March 15, 2017 – the database contains more than 33 million records from government departments and large corporate clients which get sold onto marketers.
NEW YORK — Millions of records from a commercial corporate database have been leaked.
The database, about 52GB in size, contains just under 33.7 million unique email addresses and other contact information from employees of thousands of companies, representing a large portion of the US corporate population.
Dun & Bradstreet, a business services giant, confirmed that it owns the database, which it acquired as part of a 2015 deal to buy NetProspex for $125 million.
This entire database is used for marketers who want to directly target their own email campaigns and through other communications methods for current and prospective customers.
The data can be bought either in bulk or by type of record by companies, but it’s not known exactly how much the going rate is for a full data set of this size. We understand from a 2015 brochure that the cost of accessing a half-million records can cost some firms up to $200,000.

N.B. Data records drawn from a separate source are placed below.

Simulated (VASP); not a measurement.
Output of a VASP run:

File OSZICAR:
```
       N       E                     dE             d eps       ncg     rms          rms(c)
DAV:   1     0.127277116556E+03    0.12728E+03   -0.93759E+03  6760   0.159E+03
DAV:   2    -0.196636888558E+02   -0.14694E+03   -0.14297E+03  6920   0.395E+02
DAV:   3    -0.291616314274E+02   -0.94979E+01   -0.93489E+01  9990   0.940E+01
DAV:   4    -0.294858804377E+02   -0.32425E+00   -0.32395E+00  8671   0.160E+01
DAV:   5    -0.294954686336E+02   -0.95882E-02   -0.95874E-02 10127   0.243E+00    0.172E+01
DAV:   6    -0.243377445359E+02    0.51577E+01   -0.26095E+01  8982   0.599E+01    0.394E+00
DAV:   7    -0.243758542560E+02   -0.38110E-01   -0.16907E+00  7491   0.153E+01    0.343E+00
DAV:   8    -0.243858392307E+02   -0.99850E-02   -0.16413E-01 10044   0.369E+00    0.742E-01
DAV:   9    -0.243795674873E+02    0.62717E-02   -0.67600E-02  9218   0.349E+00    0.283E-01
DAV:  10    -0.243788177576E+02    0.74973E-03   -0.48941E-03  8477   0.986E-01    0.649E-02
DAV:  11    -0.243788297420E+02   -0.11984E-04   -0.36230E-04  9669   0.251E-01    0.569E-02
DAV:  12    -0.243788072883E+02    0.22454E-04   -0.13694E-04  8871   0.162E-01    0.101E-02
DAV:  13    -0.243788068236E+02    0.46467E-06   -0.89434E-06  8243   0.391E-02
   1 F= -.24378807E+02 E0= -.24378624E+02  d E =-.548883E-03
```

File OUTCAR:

In a blog post Tuesday, Hunt said the breakdown was entirely US-focused. California was the most represented demographic, with over four million records, followed by New York with 2.7 million records and Texas with 2.6 million records.
Hunt’s analysis of the records showed that the leading organization by records is the Department of Defense, with 101,013 employee records, followed closely by the US Postal Service with 88,153 employee records.
A spokesperson for Dun & Bradshaw would not talk on the record beyond an emailed statement, sent prior to publication.
“We’ve carefully evaluated the information that was shared with us and it is of a type and in a format that we deliver to customers every day. Based on our analysis, it was not accessed or exposed through a Dun & Bradstreet system,” the statement read.
The spokesperson said an internal investigation showed that while the data belongs to the company, its own systems were not breached or exposed. The company added that the data was approximately six months old and the bulk data had been sold to “thousands” of other firms.
Dun & Bradstreet downplayed the risk to its customers and those it collects data on. The company said that the data contains “generally publicly available business contact data, used for sales and marketing purposes.”